Assuming that exercising your mind keeps it sharp, here’s a riddle for you: What Seattle food vendor feeds 872 customers seven meals weekly, 38 weeks a year, yet has neither an address for Yelp critics to pinpoint nor menus to choose from – and also doesn’t charge for its services or expect to be tipped?
The answer is Backpack Brigade, which since 2014 has been distributing weekend food supplies to homeless and displaced Seattle schoolchildren who might otherwise go hungry. And though the grunt work of filling nearly 900 white plastic bags with Cup of Noodles, rice and beans, and oatmeal is done by a small army of volunteers, the heart and brains of the operation is Executive Director, Nichelle Hilton.
While attending training on how to run a food bank, Nichelle learned that hundreds of Seattle schoolchildren were at risk of going unfed over the weekends, when their challenging home situation might fail to provide the nutrition they got during the week at school. “How could we let this happen?” she remembers thinking.

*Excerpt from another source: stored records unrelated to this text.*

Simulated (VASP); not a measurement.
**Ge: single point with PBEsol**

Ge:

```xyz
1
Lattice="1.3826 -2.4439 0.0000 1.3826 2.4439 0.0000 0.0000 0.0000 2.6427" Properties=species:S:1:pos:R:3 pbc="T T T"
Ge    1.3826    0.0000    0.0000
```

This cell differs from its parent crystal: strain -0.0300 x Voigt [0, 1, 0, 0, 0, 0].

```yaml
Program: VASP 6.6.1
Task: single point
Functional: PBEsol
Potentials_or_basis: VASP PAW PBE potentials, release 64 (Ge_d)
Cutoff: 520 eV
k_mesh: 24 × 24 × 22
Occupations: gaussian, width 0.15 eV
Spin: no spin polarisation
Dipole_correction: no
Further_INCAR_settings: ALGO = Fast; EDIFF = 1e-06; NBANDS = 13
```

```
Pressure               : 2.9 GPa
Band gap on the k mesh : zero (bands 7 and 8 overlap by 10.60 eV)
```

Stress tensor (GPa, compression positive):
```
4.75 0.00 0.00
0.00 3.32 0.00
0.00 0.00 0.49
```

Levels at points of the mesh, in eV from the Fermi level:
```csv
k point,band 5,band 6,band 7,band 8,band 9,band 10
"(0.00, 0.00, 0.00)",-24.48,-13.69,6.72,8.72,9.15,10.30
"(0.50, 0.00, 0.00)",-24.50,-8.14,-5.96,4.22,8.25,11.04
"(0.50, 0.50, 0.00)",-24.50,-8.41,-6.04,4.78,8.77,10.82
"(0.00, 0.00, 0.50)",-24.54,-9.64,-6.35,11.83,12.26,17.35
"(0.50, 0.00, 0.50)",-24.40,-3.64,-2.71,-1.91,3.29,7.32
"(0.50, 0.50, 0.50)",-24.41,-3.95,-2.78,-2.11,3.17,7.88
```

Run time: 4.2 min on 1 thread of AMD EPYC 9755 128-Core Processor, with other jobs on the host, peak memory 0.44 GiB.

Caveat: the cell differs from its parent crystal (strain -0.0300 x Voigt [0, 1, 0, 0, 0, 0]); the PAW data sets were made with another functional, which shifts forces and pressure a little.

For this woman who has worked in nonprofits since she was 18, the response was to put food into the hands of the hungry children. Beginning with eight bags in 2014, Backpack Brigade distributes packages of seven meals – three dinners, two lunches, two breakfasts, and snacks – to K-8 schoolchildren at the end of the school day on Fridays. High schoolers, if identified as in need by a nurse or counselor, may be discreetly offered an inconspicuous box of food to take home.
This gets done on a yearly budget of $200,000 – which, as Nichelle points out, “someone could sneeze that, in this city.”
What makes such a low-cost operation possible – each bag of food for a hungry child costs less than eight dollars – are the more-than-50 volunteers who weekly work in the program’s small warehouse not far from CenturyLink Field to fill the white plastic bags with food and get them to the children.
Wednesday, between eight and 10 volunteers show up to begin setting up the bags, which includes doing inventory and fluffing open the bags that then go in bunches of eight into blue plastic crates on the room’s 17 tables. Many of these volunteers are regulars. Thursday, when the preparation includes bagging small amounts of rice and beans and assembling the meal bags, is a popular day for work groups such as Microsoft and other tech companies, church groups, and even book clubs.
“Just to get the count from the storage to the tables, that’s too much to do in one day,” notes Nichelle.
“Here, the bags you touch now will be in a child’s hands tomorrow.” ~Nichelle Hilton
Friday, when the food bags are delivered to some 20 schools, is the busiest day requiring the most volunteers, about 25 people, including 16–18 drivers. The biggest delivery is 19 heavy crates, which both the vehicle and the driver must be able to carry – not to mention the little 5-year-old kindergartener girl who has to lug it home.
At the end of the day, “We sweep and push all the tables into the middle, and then all those volunteers take off,” says Nichelle. “I wait for all the drivers to come back and push all those crates into the middle, and that’s that.”
She impishly adds, “There’s a funny little competition between Friday and Wednesday: If anything goes wrong on Friday, it is Wednesday’s fault, and when Wednesday gets here and there is a mess, it’s Friday’s fault!”
Backpack Brigade is looking at providing its services to the Seattle schools that offer six weeks of summer classes to fill the gap for children who can’t make it to a Summer Meals site around the city. As Nichelle explains, “We partner with a lot of schools, a lot of the parks, and then the school districts have referrals of all the different parks and food banks. And some are even at shelter sites that host summer meal programs – which is free lunch, every day, for anyone under 18, no questions asked.” It is all about filling those gaps.
Not surprisingly, “We always need money, food, and volunteers,” Nichelle says. “With everything we do, there’s not much overhead. I just need one champion; I just need one Seahawks player to come and champion our cause.”
In the meantime, the Backpack Brigade warehouse is an excellent place to meet other concerned Seattleites and gain the satisfaction of knowing you’ve done something tangible to put food in a hungry child’s mouth.
As Nichelle puts it, “Here, the bags you touch now will be in a child’s hands tomorrow.”